In an interview Wednesday, Mitts reiterated that she “let the mayor know how she felt,” but voted for the closings because she was outnumbered by his supporters and figured her stance could be wrong.

Both agreed Tuesday night on a few things, including improving relations between the police and the community and considering participatory budgeting, which gives residents the reins over a portion of the alderman’s $1.3 million menu money.

The personal jabs started early, when Lawrence asked the candidates how they would improve schools.

Mitts said she fought to ensure no ward school closed in 2013 when 50 schools were shuttered citywide, four of them in Austin.

Stamps gave Mitts credit but said the alderman is wrong for allowing charters to come in and take resources that could go to neighborhood schools. She also mentioned a federal investigation of Concept Schools, the group that brought the Horizon Science Academy charter to Austin.

But when she invoked her late mother, activist Marion Stamps, and her commitment to fighting for equal education, Mitts made a comment that drew audible gasps and some laughter from the audience.
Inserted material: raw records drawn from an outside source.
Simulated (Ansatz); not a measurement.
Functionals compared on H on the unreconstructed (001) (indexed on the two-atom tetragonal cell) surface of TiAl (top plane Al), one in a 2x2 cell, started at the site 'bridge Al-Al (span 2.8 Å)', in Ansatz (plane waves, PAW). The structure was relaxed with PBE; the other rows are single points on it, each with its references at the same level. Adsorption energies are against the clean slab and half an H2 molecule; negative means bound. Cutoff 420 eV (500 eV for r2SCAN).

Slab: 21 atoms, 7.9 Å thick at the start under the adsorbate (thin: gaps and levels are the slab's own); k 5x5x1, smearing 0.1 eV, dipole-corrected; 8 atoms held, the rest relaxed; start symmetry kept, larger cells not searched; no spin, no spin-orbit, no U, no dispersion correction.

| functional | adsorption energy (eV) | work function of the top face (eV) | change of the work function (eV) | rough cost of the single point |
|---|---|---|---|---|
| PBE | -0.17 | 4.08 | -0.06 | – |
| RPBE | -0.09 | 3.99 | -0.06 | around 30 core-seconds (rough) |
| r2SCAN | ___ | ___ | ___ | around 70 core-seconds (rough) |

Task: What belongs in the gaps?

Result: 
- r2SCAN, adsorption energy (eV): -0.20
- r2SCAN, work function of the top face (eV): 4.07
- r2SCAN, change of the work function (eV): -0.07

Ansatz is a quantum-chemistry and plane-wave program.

“Let your mother rest. My mother is gone as well,” Mitts said, pointing to Stamps’ repeated mentions of her mother throughout the race. “We are trying to represent the 37th Ward; neither of our mothers will be here to do that.”

Stamps wasn’t the only one who used a trademark comment that evening. At least three times, Mitts cited the Wal-Mart she brought to the ward, a go-to response when asked about her track record.

Lawrence asked her to name other accomplishments in terms of business development. She said she helped bring 200 jobs to the Freedman Seating company at 4545 W. Augusta, as well as an auto parts shop and a hot dog restaurant.

“When we were in a recession, I was still cutting ribbons in the 37th Ward,” Mitts said.

Stamps, who held a large minimum-wage rally this month, said Mitts should have worked toward livable wages instead of bringing in a big corporation like Wal-Mart.

The two then had a cringe-worthy exchange on ward boundaries while talking about youth activities.

After Mitts said she wants to build a youth center, Stamps accused an already-existing after-school program – By The Hand – of picking and choosing which kids get to use the facility. (A child must enroll for the program).

Mitts said the building at 415 N. Laramie isn’t even in the 37th Ward.

“If you have a complaint, take it to the alderman from the 28th Ward,” Mitts said.

City records show Stamps was correct by a hair, according to an official ward map: 415 N. Laramie is less than a block north of the ward’s southern border on Kinzie. The building was in the 28th Ward under the old map boundaries, which were changed in January 2012 and took effect the beginning of this year.

Stamps told the alderman to “investigate” why a ‘Mitts’ banner is hanging outside the building.

Mitts argued Stamps can’t really know the issues since she’s only lived in the ward a few years. Stamps fired back that she doesn’t need to be a resident for 35 years to know what the community needs.

One audience question asked Tuesday night touched on a now-controversial issue for Mitts, who issued an apology Wednesday about anti-gay comments she made last weekend at a candidates forum.

The Sun-Times first reported her comments, which were caught on video at a League of Women Voters forum on Saturday: “I don’t want to be biased here, but I don’t support the fact that we can have two women married, two men married and we pay our fees and your tax dollars go. And they can get the same benefit as the woman or a man get. And I don’t think that that playing field is level.”

At Tuesday night’s debate, Mitts said she has never supported gay rights in her professional or personal life. But if “the law supports gay rights, so will I.”

Stamps said she’s a supporter and has relatives who practice “an alternative lifestyle.”

Mitts refused to discuss Tuesday night’s comments with AustinTalks after the Sun-Times story broke, but her office issued a statement that began, “I support gay rights.”

Another audience member wanted to know about an old request for a speed bump that has received no response: When would Mitts’ office get back to them?

The alderman asked the person to come see her after the debate, promising to to take care of it.

“If there are any service requests, we are here for you,” Mitts said, explaining that the system can mess up requests sometimes. “Please stay on it so we can get it done.”

She also said if there had been problems in her office getting back to people, it was because her mother and brother had died. “I hit a bump in the road two years ago.”

Mitts used part of her closing statement to say that people shouldn’t vote for someone who disrespects the current leadership. Earlier in the night, Mitts said Stamps had never even introduced herself to the alderman.

Stamps was visibly upset at the alderman’s comments, but she’d already given her final statement.

On Wednesday, Stamps said she met the alderman when she first got elected, then again when she permanently moved to the ward four years ago.

The two capped the bitter ending with a handshake, a couple minutes before Stamps could be seen introducing a toddler to the alderman.